I have created a layout that consists of imageviews and textviews. When I run the App every thing is fine on portrait screen orientation, but when I rotate the device to be in lanscape the imageviews shrinks (smaller in size).
I want to have (regardless of the screen orientation) the same size of views. I do not want the views to look smaller or bigger, I want the same sizes across different screen orientations.
Note: All dimesnions in the layout are in dp for width and height and the text font it is in sp.
Are your ImageView's being sized by attributes that align to edges, and then margin distances? This would distort your image as the parent boundaries change on device orientation.
Also, please provide your xml code, I don't have the reputation to ask as a comment.
Android tries to help you create responsive layouts (layouts that change the position and size of elements depending on how large the device screen is) through the use of things like layout_weights, settinging the width/height to match_parent, etc. Because of this, if you use these attributes and then rotate the phone screen, the size of your images is going to change because the system will think that you want to text/images to change size depending on orientation or device screen size.
Even if you mix layout weights and hard coded dp pixel sizes this will happen - what happens is that android measures all of your hard coded values and wrap content values, and then for any extra room on the screen, it expands the views that have weight, proportional to the weight number you give them. This is why you'll sometimes see people setting layout_height="0dp" and then setting a weight.
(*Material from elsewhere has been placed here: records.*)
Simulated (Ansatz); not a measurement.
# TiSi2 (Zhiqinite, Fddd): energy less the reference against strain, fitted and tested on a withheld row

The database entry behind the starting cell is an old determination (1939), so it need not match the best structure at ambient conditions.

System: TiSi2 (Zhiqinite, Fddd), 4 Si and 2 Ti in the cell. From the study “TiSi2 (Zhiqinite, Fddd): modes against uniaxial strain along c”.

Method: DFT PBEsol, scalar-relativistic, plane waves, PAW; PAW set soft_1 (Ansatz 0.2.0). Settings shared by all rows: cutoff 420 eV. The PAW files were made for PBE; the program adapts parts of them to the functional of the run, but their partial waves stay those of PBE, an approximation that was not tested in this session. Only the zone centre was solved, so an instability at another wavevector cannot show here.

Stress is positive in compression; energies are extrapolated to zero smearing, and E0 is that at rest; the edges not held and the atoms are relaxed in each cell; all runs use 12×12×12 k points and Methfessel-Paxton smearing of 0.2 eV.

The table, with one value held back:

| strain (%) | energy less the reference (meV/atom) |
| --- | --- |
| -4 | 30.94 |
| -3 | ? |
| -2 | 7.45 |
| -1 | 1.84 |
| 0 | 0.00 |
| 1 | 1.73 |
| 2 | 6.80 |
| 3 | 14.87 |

If you want an image that is always the same size, you can hard-code a certain number of dp pixels and remove any mention of layout_weight or match_parent. You can hard-code margins too. Depending on the size of the image, this will mean if you view the image on a phone that's too small, part off it will end up off-screen. There are a variety of ways to deal with this depending on what you want to happen. For example, if you want to elements on the screen to stay the same size but rearrange themselves depending on the device's screen size, you can make multiple layouts for different screen sizes and use resource folder qualifiers.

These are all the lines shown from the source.